Limitless options and viewer forgiveness aside, there is one rule the show has to follow — outside of standards and practices, that is. “I credit Bob Singer for instilling from very early on the idea that the show can go anywhere as long as the characters stay true to themselves,” former showrunner Jeremy Carver says. “The core of the show is the bond between the brothers.” With Sam and Dean as its foundation, the show can make episodes like season 11’s “Baby,” which was shot entirely from the perspective of the Impala, or season 13’s “Scoobynatural,” an animated crossover with Scooby-Doo and the gang. “One of the fun takeaways of watching Supernatural is that if you can imagine it, there’s probably a little town somewhere in America where it’s happening,” Gamble says. “It’s unlike any other show, really, in the history of American television.” And 14 seasons in, it’s still finding ways to surprise fans by, say, bringing John Winchester back.
“DAD?”
Standing next to his little brother in the Men of Letters bunker, Dean can’t believe what he’s seeing. This time he’s not enlisting his brother to find Dad, because Dad has come to them. And he hasn’t changed much. His beard has more gray in it and his face is thinner, but it will surprise no one that John comes back with a rifle in his hand. (Sorry, Walking Dead fans; the rifle came before Lucille.) But John isn’t the only one who’s changed. Standing across from him, Sam and Dean are no longer the kids who crammed toy army men into the ashtray of the Impala, or even the young men who went looking for him in the pilot. They’ve grown up. Their lives, quite simply, have changed. The same can be said of the actors themselves. In fact, Ackles is currently two years older than Morgan was when he filmed the pilot. “That’s how full circle it all is,” Morgan says. “Like a father would be, I’m very proud of the guys. It makes me get choked up because they’ve done so well here. Episode 300? That’s unheard of.”
As for how John comes back, let’s just say things get weird — don’t they always? — and there’s an altered reality at play. “Our guys are put in a position where they essentially can have a wish granted,” Dabb says. “They’re actually expecting something else, but [John’s return] comes from a place of want by Dean. The need for closure is really what brings John back into their lives.” But John isn’t the only person who comes back into their lives. As with any altered reality, not everything changes for the good. Without getting too specific, whatever brings John back also causes the return of Zachariah (Kurt Fuller), the no-BS angel who saw Sam and Dean as nothing more than thorns in his side. (Like Kripke said, angels are dicks!) Speaking of angels, this reality also affects Castiel in… certain ways. This time the boys are dealing with a different (though not entirely unfamiliar) version of their friend.

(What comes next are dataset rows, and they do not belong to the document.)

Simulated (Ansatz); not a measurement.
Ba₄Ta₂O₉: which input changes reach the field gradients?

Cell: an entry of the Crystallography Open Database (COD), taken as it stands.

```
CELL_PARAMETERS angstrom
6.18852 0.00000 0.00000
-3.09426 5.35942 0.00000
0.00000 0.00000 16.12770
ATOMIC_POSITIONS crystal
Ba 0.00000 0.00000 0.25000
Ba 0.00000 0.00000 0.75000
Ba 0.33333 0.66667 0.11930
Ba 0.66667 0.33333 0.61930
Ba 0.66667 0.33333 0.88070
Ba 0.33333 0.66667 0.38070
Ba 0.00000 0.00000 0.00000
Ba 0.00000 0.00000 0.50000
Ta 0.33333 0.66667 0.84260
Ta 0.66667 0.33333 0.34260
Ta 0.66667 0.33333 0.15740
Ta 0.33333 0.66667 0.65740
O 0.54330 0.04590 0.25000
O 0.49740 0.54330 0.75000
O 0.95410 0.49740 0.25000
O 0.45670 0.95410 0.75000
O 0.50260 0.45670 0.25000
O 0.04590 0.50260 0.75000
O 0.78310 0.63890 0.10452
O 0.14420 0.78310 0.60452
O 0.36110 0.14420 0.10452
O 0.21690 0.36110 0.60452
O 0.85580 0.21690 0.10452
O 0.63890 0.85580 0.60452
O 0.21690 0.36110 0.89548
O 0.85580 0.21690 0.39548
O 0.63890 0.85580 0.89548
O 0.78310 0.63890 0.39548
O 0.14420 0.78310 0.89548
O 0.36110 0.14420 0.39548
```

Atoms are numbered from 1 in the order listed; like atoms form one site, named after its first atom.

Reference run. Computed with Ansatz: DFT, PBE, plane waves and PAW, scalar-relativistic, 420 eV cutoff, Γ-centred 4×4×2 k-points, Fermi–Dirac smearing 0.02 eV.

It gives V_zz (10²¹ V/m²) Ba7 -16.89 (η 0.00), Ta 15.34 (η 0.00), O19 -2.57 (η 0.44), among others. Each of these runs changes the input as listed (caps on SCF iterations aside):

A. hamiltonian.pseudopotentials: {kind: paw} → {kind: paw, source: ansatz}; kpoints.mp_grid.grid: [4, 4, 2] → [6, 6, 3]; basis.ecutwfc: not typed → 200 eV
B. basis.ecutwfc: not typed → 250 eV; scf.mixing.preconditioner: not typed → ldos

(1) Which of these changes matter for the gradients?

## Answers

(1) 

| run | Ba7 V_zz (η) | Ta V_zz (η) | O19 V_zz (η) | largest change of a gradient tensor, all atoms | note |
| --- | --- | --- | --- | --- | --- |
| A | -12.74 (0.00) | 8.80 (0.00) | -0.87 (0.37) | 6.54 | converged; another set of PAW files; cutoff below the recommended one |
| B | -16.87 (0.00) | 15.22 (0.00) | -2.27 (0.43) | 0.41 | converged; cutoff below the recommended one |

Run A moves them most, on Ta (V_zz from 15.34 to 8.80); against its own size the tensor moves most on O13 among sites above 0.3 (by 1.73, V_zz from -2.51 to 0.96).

But for Morgan, who’s been asked for years about returning, it has always been about bringing John back in the right way. “The relationships between these three men were so open, so if I was going to come back, it would be nice to have some closure, especially with Sammy,” Morgan says. And before the hour’s over, both boys will get a moment alone with Dad. “This episode gives Sam a chance to forgive,” Padalecki says. Ackles adds, “For Dean, the whole episode is a dream that he doesn’t want to wake up from. But he knows he has to.”
Back in the bunker’s kitchen where Padalecki declared “reunion time” just hours ago, Sam and Dean are sitting around a table sharing a bottle of whiskey with their father and catching him up on everything he’s missed. Yes, they’ve saved the world (more than once). Yes, Lucifer has a son. But most important, John’s late wife, Mary — the woman he spent his life trying to avenge — is alive. Right then Mary rounds the corner for the moment she never saw coming, but in a strange way has always been waiting for. “Everything’s right in the world in this bubble of time,” Samantha Smith, who plays Mary, says of the couple’s reunion. “It’s very romantic.”
But as the Winchesters know a bit too well, all good things must come to an end. And when this is said and done, Sam and Dean will return to their life, driving down crazy street next to each other. Because despite the show hitting 300 episodes, nobody’s ready to call it quits just yet. “I don’t think we’re ready to throw in the towel,” Ackles says. “We’ve still got a little gas in the tank.” Put another way, Sam and Dean still got work to do.